ALEXNET - rugbyprof/5443-Data-Mining GitHub Wiki

Imagenet

ImageNet project was started in 2007. This project downloaded billion images from internet and labeled by human using Amazon’s Mechanical Turk crowd-sourcing tool. This dataset has over 15 million labeled high-resolution images belonging to roughly 22,000 categories. ImageNet is an ongoing research effort to provide researchers around the world an easily accessible image database.

Top-1 error

This makes the top one guess about the image label.

Top-5 error

This makes the top five guesses about the image label.

Normalization

As the dataset contains variable resolution images but system requires a constant input dimensionality. So normalization is done by down-sampling the images to a fixed resolution of 256 × 256.

Alexnet

AlexNet is the first deep architecture which was introduced by one of the pioneers in deep learning – Geoffrey Hinton and his colleagues. This is the name of a convolutional neural network, which was originally written in CUDA to run with GPU support. Alexnet won the difficult ImageNet Large Scale Visual Recognition Challenge (ILSVRC) in 2012 by a large margin which was a significant breakthrough.
https://papers.nips.cc/paper/4824-imagenet-classification-with-deep-convolutional-neural-networks.pdf

Stride

Stride is the number of pixels by which we slide our filter matrix over the input matrix. When the stride is 1 then we move the filters one pixel at a time. When the stride is 2, then the filters jump 2 pixels at a time as we slide them around. Having a larger stride will produce smaller feature maps.

Padding

The padding defines how the border of a sample is handled. A padded convolution will keep the output dimensions equal to the input, whereas unpadded convolutions will crop away some of the borders if the kernel is larger than 1. If the input matrix is padded with zeros around the border, we can apply the filter to bordering elements of our input image matrix which allows us to control the size of the feature maps.

Output Size

The size of output by running a filter over the input image is calculated by, output size = (N – F)/S + 1, where N=size of original image, F= size of filter, S=stride.

Example

Given, image Size: 227 x 227 x 3 and 96 filters of size 11x11 with stride of 4 and padding 0. output size = (227-11)/4 + 1 = 55 is the size of the outcome.

https://www.analyticsvidhya.com/blog/2016/04/deep-learning-computer-vision-introduction-convolution-neural-networks/

Difference between a convolution layer and a fully-connected layer

Convolutional layers just "slide" the same filters across the input, so it can basically deal with input of an arbitrary spatial size. While Fully connected layers can only deal with input of a fixed size, because it requires a certain amount of parameters to "fully connect" the input and output.

Architecture Explanation

Architecture explanation of Alexnet

GPU

In 1980s, CPU was used for training a neural network. To speed up the training GPU's are used in Alexnet. A single GTX 580 GPU has only 3GB of memory, which limits the maximum size of the networks.We spread the net across two GPUs. Current GPUs are particularly well-suited because the work can be done parallely.

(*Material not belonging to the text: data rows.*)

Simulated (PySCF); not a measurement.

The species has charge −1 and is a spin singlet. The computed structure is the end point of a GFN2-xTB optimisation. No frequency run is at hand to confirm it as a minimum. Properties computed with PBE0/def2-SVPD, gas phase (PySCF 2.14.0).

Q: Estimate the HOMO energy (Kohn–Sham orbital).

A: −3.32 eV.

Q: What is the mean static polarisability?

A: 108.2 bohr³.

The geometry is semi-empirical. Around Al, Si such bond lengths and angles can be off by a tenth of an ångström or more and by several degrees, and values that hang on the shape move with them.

Local Response Normalization

This encourage different convolution kernels to learn different features. A kernel is a “matrix” applied on a square area of pixels. Each entry in the matrix multiplies the pixel under it, then the neuron sums up everything, applies the offset, and passes it through the non-linearity. When two kernels have very similar matrices, it will detect similar features and this reduces the expressiveness of the network. Equation: This first imposes an order to the kernels and looks at n adjacent kernels. For each kernel, the equation inhibits an entry in the matrix if the adjacent kernels have a high value in that same entry. This scheme aids generalization.

Overlapping Pooling

Overlap pooling downsize the image by gathering together a small window of pixels. Traditionally, a given pixel was used only in one of the pooling neuron. This paper proposed to overlap the pooling windows so that the same pixel can be used by two different pooling neurons.

Overfitting

Alexnet architecture has 60 million parameters which turns out to be insufficient to learn so many parameters which causes danger of overfitting.

Reducing Overfitting

To reduce overfitting we use two ways

Data Augmentation

A good way to make the most out of a dataset is often to augment it by distorting each sample in a way that ensures the label stays valid. In this method they artificially enlarged the dataset using label-preserving transformations.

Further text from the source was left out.